When the Taliban demolished statues of the Buddha, many people all over the world, including many non-Buddhists, denounced the destruction as an act of barbarism. The government of China has announced plans to perpetrate a similar atrocity.
In Tianjiajing, Henan province (east-central China)is a century-old sanctuary of the Virgin Mary. The sanctuary was nearly destroyed by the Japanese, and later by the Red Guards, but since 1979, citizens have been rebuilding it.

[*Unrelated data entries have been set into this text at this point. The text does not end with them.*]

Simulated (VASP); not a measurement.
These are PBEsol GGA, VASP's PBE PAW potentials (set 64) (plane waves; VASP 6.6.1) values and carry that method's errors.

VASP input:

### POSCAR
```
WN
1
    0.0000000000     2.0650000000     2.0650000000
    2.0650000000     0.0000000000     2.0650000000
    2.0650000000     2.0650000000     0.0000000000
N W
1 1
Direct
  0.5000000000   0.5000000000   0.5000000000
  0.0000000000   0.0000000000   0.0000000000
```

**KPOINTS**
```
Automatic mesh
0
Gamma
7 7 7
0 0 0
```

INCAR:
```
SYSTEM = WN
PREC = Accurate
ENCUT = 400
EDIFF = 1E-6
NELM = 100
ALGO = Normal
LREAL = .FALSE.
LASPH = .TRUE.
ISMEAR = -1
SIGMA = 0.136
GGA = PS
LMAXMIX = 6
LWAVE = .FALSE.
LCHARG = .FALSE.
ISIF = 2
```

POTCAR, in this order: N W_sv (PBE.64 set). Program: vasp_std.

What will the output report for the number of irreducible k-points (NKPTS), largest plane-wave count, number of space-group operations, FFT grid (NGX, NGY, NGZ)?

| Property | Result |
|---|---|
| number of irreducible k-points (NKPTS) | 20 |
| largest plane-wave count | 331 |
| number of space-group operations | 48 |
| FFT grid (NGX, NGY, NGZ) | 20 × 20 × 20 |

The sanctuary features a statue of Mary in her role as “Our Lady of Mount Carmel.” On July 16, the worldwide Mount Carmel feast day, as many as fifty thousand pilgrims visit the sanctuary. Yet as reported in AsiaNews.it, the provincial government has recently forbidden visits to the shrine, and declared that the police and military will prevent the July 16 pilgrimages. Moreover, the government has declared that the entire shrine will be dynamited. Nor will local Catholics be allowed to save the Mary statue, or other sacred artwork on the site, by removing them before the explosions go off.
Some local Catholics believe that the government may want the property, which sits high on a mountain overlooking a valley, to build a hotel, or for a home for a high Communist party official. This certainly possible; as Mencius, the greatest developer of Confucian thought, observed, “Now the way feudal lords take from the people is no different from robbery.” But mere rapacity does not explain why the government is so determined to destroy the statue, rather than allow it to be taken to another location.
The Chinese government is terrified of large public assemblies not directed by the government. Should the Mary statue not be destroyed, its new location might become a site of mass gatherings. People at the mass gathering would of course remember the history of the theft of the statue’s original location.
Around the world, many people are urging their own governments to request that the Chinese government cancel plans to demolish the Tianjiajing sanctuary. The dynamiting would reveal the current Chinese regime, at least in this regard, as even more maliciously destructive than the Japanese fascist army or Maoist Red Guards.
“The mandate of heaven” was the traditional ideological basis of the rule of a Chinese government. Mencius said: “Heaven sees as the people see; Heaven hears as the people hear.” Thus, the dissatisfaction of the people could remove the mandate of Heaven from a ruler, and place it on another ruler. Mencius considered revolution to be morally imperative in some cases.
A government which trembles in fear at the prospect of China’s tiny Catholic minority gathering to honor the Virgin is plainly a government which has lost the Mandate of Heaven; it is the kind of tyranny against which Mencius and Confucius specifically sanctioned armed revolution. (Analects 11:17: Mencius book 7).